According to Werner Vogels's blog post entitled Amazon EBS - Elastic Block Store has launched, it seems that my friends at Amazon have plugged a gaping hole in their cloud computing platform story. Werner writes
Back in the days when we made the architectural decision to virtualize the internal Amazon infrastructure one of the first steps we took was a deep analysis of the way that storage was used by the internal Amazon services. We had to make sure that the infrastructure storage solutions we were going to develop would be highly effective for developers by addressing the most common patterns first. That analysis led us to three top patterns:
- Key-Value storage. The majority of the Amazon storage patterns were based on primary key access leading to single value or object. This pattern led to the development of Amazon S3.
- Simple Structured Data storage. A second large category of storage patterns were satisfied by access to simple query interface into structured datasets. Fast indexing allows high-speed lookups over large dataset. This pattern led to the development of Amazon SimpleDB. A common pattern we see is that secondary keys to objects stored in Amazon S3 are stored in SimpleDB, where lookups result in sets of S3 (primary) keys.

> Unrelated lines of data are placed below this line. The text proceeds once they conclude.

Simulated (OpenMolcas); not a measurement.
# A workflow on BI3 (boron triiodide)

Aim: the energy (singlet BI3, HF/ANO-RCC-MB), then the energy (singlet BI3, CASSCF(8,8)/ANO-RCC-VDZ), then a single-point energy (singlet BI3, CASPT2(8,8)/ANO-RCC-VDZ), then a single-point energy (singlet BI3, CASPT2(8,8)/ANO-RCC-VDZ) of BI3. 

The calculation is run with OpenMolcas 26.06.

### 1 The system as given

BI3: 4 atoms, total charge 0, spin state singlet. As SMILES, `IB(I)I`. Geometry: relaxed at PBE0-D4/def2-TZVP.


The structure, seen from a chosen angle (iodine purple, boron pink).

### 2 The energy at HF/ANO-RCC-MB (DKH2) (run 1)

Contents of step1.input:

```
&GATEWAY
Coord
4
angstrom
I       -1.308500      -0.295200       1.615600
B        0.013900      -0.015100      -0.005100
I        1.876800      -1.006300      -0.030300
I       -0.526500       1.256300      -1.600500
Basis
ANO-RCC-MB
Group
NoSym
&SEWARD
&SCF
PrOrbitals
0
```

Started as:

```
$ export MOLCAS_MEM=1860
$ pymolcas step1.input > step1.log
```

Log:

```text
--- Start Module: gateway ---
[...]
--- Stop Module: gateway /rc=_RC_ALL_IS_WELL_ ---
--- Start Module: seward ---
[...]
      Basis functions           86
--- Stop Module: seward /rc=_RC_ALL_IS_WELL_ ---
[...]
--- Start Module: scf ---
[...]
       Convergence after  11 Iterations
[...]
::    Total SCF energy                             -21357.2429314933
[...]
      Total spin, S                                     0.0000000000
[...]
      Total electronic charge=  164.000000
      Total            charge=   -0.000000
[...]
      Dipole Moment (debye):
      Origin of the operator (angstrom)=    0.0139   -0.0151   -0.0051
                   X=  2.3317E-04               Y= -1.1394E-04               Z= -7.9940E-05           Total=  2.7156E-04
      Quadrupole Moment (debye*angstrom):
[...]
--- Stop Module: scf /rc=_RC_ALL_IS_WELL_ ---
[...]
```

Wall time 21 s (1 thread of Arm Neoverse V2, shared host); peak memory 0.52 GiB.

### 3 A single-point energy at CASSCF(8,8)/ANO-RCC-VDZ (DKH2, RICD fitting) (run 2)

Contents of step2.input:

- Block storage. The remaining bucket holds a variety of storage patterns ranging special file systems such as ZFS to applications managing their own block storage (e.g. cache servers) to relational databases. This category is served by Amazon EBS which provides the fundamental building block for implementing a variety of storage patterns.
What I like about Werner's post is that it shows that Amazon had a clear vision and strategy around providing hosted cloud services and has been steadily executing on it.
S3 handled what I've typically heard described as "blob storage". A typical Web application typically has media files and other resources (images, CSS stylesheets, scripts, video files, etc) that is simply accessed by name/path. However a lot of these resources also have metadata (e.g. a video file on YouTube has metadata about it's rating, who uploaded it, number of views, etc) which need to be stored as well. This need for queryable, schematized storage is where SimpleDB comes in. EC2 provides a virtual server that can be used for computation complete with a local file system instance which isn't persistent if the virtual server goes down for any reason. With SimpleDB and S3 you have the building blocks to build a large class of "Web 2.0" style applications when you throw in the computational capabilities provided by EC2.
However neither S3 nor SimpleDB provides a solution for a developer who simply wants the typical LAMP or WISC developer experience of building a database driven Web application or for applications that may have custom storage needs that don't fit neatly into the buckets of blob storage or schematized storage. Without access to a persistent filesystem, developers on Amazon's cloud computing platform have had to come up with sophisticated solutions involving backing data up manually from EC2 to S3 to get the desired experience.
EBS is the final piece in the puzzle that had prevented Amazon's cloud computing platform from being comparable to traditional hosting solutions. With EBS Amazon is now superior to most traditional hosting solutions from a developer usability perspective as well as cost. Google App Engine now looks like a plaything in comparison. In fact, you could build GAE on top of Amazon's cloud computing platform now that the EBS has solved persistent custom storage problem. It will be interesting to see if higher level cloud computing platforms such as App Engine start getting built on top of Amazon's cloud computing platform. Simply porting GAE wholesale would be an interesting academic exercise and a fun hacking project.
Now Playing: T.I. - Whatever You Like